A vibrant, aromatic Balinese ‘complete’ spice paste (Base Genep) forming the flavor foundation for many traditional dishes, offering a perfect balance of earthy, spicy, and fresh notes. Essential for authentic Balinese cuisine.

Balinese Spice Paste: Basa Rajang
A vibrant, aromatic Balinese 'complete' spice paste (Base Genep) forming the flavor foundation for many traditional dishes, offering a perfect balance of earthy, spicy, and fresh notes. Essential for authentic Balinese cuisine.
Ingredients
- 6 cloves garlic peeled
- 10 small shallots peeled
- 5 cm ginger peeled and sliced
- 5 cm galangal peeled and sliced
- 4 cm fresh turmeric peeled and sliced
- 3 stalks lemongrass white part only
- 3 bird's eye chilies deseeded (optional)
- 5 Kaffir lime leaves stem removed finely sliced
- 1 tsp white peppercorns
- 1 tsp coriander seeds
- 1/2 tsp cumin seeds
- 1/4 tsp nutmeg grated
- 1 tbsp palm sugar
- 1/2 tsp salt
- 2 tbsp vegetable oil
Instructions
- Toast coriander, cumin, and white peppercorns in a dry pan over medium heat until fragrant, about 1-2 minutes. Grind them into a fine powder using a spice grinder or mortar and pestle.
- Combine all fresh ingredients (garlic, shallots, ginger, galangal, turmeric, lemongrass, chilies, Kaffir lime leaves) with the ground toasted spices, palm sugar, and salt in a large mortar and pestle, or a food processor.
- Pound or process until a smooth, fragrant paste forms. If using a food processor, you might need to add 1-2 tablespoons of vegetable oil or water to aid blending.
- Heat 2 tablespoons of vegetable oil in a wok or frying pan over medium heat. Add the prepared spice paste and sauté for 7-10 minutes, stirring frequently, until very fragrant and the raw smell has disappeared. This step enhances the flavor and helps preserve the paste.

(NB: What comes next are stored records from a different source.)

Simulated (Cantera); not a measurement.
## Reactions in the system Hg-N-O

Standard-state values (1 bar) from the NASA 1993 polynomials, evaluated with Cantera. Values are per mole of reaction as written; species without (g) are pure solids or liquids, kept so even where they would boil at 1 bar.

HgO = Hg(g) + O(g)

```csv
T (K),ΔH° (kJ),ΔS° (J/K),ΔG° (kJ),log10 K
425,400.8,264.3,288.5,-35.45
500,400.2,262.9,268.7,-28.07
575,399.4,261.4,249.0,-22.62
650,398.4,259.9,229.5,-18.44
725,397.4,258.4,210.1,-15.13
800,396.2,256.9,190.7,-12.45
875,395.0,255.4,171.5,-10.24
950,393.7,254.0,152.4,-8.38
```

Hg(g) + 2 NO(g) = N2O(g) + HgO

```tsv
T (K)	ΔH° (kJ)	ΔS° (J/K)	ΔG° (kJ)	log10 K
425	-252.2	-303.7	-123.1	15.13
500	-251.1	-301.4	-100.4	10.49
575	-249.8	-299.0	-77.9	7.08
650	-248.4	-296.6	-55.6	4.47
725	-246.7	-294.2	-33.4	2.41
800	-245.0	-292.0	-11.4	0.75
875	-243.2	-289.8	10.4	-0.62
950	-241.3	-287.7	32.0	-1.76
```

- Remove from heat and let cool completely. Use immediately as a base for your favorite Balinese dishes or store as directed in the cook notes.
Notes
This paste can be made in advance and stored in an airtight container in the refrigerator for up to a week, or frozen for longer. It's the base for curries, stir-fries, grilled meats, and more. Adjust chili to taste for desired heat level. For a smoother paste, use a food processor, adding a little oil or water if needed to facilitate blending.